As a result, there is only one interpretation of a particular piece of artwork, the cultural context of the piece is not particularly relevant to an understanding of the artwork, and the enduring truths of the artwork can be discovered through critical scrutiny. More importantly, this sort of perspective centers the discovery and dissemination of truth in the hands of “experts” who have the truth about the artwork. Silvers continues, saying: Moreover, autonomy of judgment is reserved for the privileged. For a threshold condition for achieving autonomy is that one enjoy at least minimal recognition as a distinct, and therefore potentially independent, entity. Dependent beings are precisely those who are considered indistinct because inseparable from their attachments and, as such, they do not qualify as autonomous(Silvers 1994: 53).
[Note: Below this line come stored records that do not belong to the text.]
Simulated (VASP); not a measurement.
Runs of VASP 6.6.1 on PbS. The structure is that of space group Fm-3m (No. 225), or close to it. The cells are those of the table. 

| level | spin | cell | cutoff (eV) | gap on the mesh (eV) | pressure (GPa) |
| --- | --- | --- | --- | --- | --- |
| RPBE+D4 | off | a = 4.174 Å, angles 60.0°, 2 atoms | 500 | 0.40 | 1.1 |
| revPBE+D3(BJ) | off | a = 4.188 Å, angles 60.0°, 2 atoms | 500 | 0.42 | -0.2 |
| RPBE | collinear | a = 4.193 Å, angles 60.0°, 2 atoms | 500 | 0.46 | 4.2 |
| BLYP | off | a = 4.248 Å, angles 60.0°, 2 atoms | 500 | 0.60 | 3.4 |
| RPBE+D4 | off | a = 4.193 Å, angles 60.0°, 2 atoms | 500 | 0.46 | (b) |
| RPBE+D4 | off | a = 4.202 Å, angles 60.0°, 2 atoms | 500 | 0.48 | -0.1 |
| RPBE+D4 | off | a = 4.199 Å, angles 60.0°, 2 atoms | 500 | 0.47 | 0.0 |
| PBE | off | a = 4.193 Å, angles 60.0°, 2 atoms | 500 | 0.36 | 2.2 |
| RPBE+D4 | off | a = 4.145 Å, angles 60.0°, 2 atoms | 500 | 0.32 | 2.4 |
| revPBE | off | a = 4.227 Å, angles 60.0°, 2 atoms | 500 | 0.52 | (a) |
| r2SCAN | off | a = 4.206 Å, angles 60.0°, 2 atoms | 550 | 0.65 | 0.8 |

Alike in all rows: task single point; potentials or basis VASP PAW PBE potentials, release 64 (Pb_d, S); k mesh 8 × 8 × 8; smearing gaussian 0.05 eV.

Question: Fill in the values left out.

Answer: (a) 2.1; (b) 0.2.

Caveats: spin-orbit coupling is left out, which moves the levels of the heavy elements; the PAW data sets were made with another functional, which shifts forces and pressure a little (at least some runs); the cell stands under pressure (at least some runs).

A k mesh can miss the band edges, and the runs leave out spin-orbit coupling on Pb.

The museum environment amplifies and intensifies this phenomenon. The museum, in multiple fashions, functions to legitimize and sanction particular artworks and particular interpretations of those artworks. The museum’s architecture and environment often serves to distinguish the viewing of artworks from the “real world” outside the walls of the museum (Walsh-Piper 1994: 106). Museums also make choices about artworks, design factors, and inclusion/exclusion of artworks, which have implications for the viewers. Walsh-Piper notes: Museums make aesthetic choices in everything they do, from the arrangement of spaces, the choice of exhibitions, the arrangement and lighting of the works of art, to the design of furnishings and brochures. The most important choice is the selection of objects to be exhibited. This power to choose is a double-edged sword; choices could be said to entomb values and preserve cultural prejudices rather than to present examples of the best (Walsh-Piper 1994: 107-08).
The role of docents and museum educators cannot be understated. Depending on the instructor’s interpretation of certain works, and the attention that they draw to a particular artwork, the impact of the received interpretation might even be greater.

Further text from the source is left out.